You can feel it – it’s electric! Boogie-woogie-woogie.

Tonight I was working on my fishtank. I’d recently rearranged some corals to let them get a little more light and also free up some new space for some new ones. The side effect was that I’d noticed that one coral was stinging another one (too close together) and had decided to move them apart. While I had my hand in the tank, I noticed a pins-and-needles feeling in my arm that was underwater and moving the coral.

Hm, I thought – pinched nerve? Was the coral stinging me in some new and unusual fashion? I dropped the coral on to a rock and pulled my hand out, then squeezed my arm with the other hand. Nope, nothing felt unusual. I put my hand back in the water and immediately felt the sensation again. “Let’s see” I thought. “This is a familiar feeling. I’ve felt this before – oh yea, that’s what it feels like when I accidently grab a live wire. It appears my tank is trying to electrocute me”.

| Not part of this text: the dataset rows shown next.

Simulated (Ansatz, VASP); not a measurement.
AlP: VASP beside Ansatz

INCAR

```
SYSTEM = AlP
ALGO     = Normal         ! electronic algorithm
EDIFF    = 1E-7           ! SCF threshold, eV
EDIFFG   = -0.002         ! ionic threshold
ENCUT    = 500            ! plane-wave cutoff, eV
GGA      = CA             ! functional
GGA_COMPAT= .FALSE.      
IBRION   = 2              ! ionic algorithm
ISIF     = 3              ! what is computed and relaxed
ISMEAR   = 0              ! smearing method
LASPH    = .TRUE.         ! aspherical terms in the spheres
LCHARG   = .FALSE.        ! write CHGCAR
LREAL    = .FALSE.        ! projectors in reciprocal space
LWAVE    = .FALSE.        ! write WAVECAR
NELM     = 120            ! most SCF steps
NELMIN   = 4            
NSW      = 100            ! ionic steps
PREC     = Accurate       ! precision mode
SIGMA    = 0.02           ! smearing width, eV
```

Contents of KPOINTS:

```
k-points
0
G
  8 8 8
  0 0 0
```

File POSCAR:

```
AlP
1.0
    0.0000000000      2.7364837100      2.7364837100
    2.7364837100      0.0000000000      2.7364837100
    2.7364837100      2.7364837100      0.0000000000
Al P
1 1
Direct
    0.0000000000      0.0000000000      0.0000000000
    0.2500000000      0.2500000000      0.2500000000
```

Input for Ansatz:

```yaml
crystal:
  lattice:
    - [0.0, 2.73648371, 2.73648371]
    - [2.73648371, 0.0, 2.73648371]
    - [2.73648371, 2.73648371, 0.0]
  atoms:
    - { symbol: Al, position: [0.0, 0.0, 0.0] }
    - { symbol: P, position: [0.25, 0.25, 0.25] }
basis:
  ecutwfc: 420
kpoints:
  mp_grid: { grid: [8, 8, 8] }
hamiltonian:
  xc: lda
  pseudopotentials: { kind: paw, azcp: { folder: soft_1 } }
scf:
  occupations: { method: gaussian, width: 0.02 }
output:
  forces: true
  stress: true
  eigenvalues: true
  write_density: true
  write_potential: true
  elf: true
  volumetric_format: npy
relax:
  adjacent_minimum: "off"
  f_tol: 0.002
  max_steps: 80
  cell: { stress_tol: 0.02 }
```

I walked around the tank a couple times and looked at the many types of electrical things I have plugged in. There were five different pumps, two heaters, a chiller, a motorized turning fan, a UV sterilizer, three sets of lights, a computer and it’s many sensors, a de-humidifier, moon lights (little blue led’s), and the hood mounted fans. Nothing was obviously smoking or had warm electrical cables. I don’t remember what the logic was, but I put my hand in the sump tank in the back room and received a shock about twice as powerful as from the main tank. At this point, I decided I wouldn’t put my hand in the sump until I had better resolved the issue.

Front of the tank (it’s a little dirty right now)

Back of the tank

I realize it may at first glance appear that anybody with that number of electric cables around salt water is just looking for a complicated and expensive method of suicide, but there’s actually some safety rules and cautionary measure that I take. First, everything is plugged into GFIs. Those breakers are supposed to automatically trip if they come into contact with a ground. Secondly, all plugs and connectors are above the level of the water – so a water leak/drip won’t flow into a socket. Third – everything that’s electrical and has to sit on the floor (the metal halide lighting balasts and chiller) are actually sitting on top of something so that if there is a flood – it’d have to cover the floor by at least six inches before it comes into contact with anything electronic.

So far, following these rules has prevented me from burning the house down.

In any case, I’d read about problems with the powerhead (pumps) shorting out and electrifying the water – so those were my first suspects. So to start, I turned off everything except for the main lights and fans. I believe I have a volt-meter someplace, but I have no idea where it is and I’m not sure which setting you put it at to test for AC in salt water. So, I used myself as the meter and dipped about the first digit of the middle finger into the main tank. No shock.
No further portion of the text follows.